Lively, entertaining reviews of, and essays on, old and newer films and everything relating to them, written by professional author William Schoell.

Thursday, April 28, 2016

THE CREEPING TERROR

Vic Savage
THE CREEPING TERROR (1964). Director: "A. J. Nelson" (Vic Savage).

Sheriff Martin Gordon (Vic Savage, who also directed) discovers that a spaceship containing two very weird creatures has landed in his figurative backyard. One of these creatures, who resembles a shambling carpet with vacuum hoses on top, shuffles around devouring people whole, victims who never seem  to have the common sense to just run away from the slow-moving alien.  Martin and his wife, Brett (Shannon O'Neil) are newlyweds who would rather be spending their time alone but Martin and his deputy Barney (Brendon Boone), as well as Dr. Bradford (William Thourlby) and Colonel Caldwell (John Caresio), must investigate all of the disappearances. The creature attacks a dance at a gymnasium and seems to consume virtually all of the souls there (at least the film might have suggested the victims were hypnotized). There is some minor suspense at the end when the protagonists try to stop the alien ship's computer from broadcasting info about earthlings and their weaknesses back to the home planet. Much of the soundtrack to The Creeping Terror was lost, which is why the movie is practically narrated. It's by no means a good movie, but it has a workable plot and might have amounted to something had it been directed by Roger Corman. Savage and the making of the film were examined in the docudrama The Creep Behind the Camera. Some of the actors in Terror actually went on to have decent careers.

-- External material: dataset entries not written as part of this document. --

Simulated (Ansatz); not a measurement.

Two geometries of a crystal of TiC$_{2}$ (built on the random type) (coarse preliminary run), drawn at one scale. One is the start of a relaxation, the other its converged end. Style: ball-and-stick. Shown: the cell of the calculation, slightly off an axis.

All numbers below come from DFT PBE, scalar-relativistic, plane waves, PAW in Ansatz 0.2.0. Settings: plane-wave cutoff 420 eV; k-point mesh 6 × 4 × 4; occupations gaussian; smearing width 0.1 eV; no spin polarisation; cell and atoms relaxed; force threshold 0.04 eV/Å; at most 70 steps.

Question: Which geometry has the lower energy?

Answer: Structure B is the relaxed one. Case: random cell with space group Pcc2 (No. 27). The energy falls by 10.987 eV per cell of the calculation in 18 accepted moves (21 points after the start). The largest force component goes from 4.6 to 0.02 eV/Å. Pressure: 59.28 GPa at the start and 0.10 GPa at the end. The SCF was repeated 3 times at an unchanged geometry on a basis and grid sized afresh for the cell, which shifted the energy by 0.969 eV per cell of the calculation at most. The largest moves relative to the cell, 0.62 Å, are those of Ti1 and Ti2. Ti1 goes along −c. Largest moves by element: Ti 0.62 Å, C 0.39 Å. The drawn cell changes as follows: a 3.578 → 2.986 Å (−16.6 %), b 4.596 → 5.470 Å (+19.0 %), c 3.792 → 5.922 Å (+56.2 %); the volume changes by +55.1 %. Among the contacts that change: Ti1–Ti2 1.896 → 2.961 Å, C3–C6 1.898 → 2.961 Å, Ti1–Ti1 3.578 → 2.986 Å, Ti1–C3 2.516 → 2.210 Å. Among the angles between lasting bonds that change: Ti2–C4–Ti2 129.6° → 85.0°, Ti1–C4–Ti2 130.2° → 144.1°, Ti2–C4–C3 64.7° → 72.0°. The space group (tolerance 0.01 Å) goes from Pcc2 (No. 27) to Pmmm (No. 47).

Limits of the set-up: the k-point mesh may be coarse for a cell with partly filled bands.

Verdict: Oy vey! *1/2.        

2 comments:

Neil A Russell said...

This is the movie that just about ruined me for science fiction films.
I saw it when I was about 7 years old and couldn't believe something that incoherent could be made and shown to an unsuspecting public.
Of course in my kid brain I didn't realize there was such a thing as a really bad independent film.
Up to this point the worst things I had seen were some of Bert Gordon's masterpieces, but then at age 6 through 8 the kind of effects that Gordon considered passable were just fine with me.
I was yet to discover Ed Wood or Herschel G Lewis and pretty much equated the quality of big bug and space monster movies with releases from Warners or Universal.
I revisited "Creeping Terror" and it's fetish driven carpet monster a few years ago when I heard news that the story of the making of CT was in the offing (headed to your review of that momentarily) and while it's just as weird as it ever was, but in a straight-line monster movie way, it's more acceptable considering how many other projects start out with good intentions and never make it to the final cut.
I've even thought there was an opening for a sequel that could be done well and even trade on the crappy original.
Although I think I'd not have the wood frame, drain hose, and rug monster except for the setup!

William said...

Sad to say, I have seen worse movies than "Creeping Terror," and maybe if Bert Gordon had made the film, while it wouldn't have been a masterpiece, it might have made for a better picture. I can't see even Gordon using such a silly monster, the grasshoppers of "Beginning of the End" notwithstanding. I love the way the victims just stand there and get eaten, or simply shove themselves into the monster's maw.

I'm surprised there hasn't been a campy sequel to this. There was even a sequel to (the far better) "Killer Shrews!"

Thanks for your very interesting comments, Neil!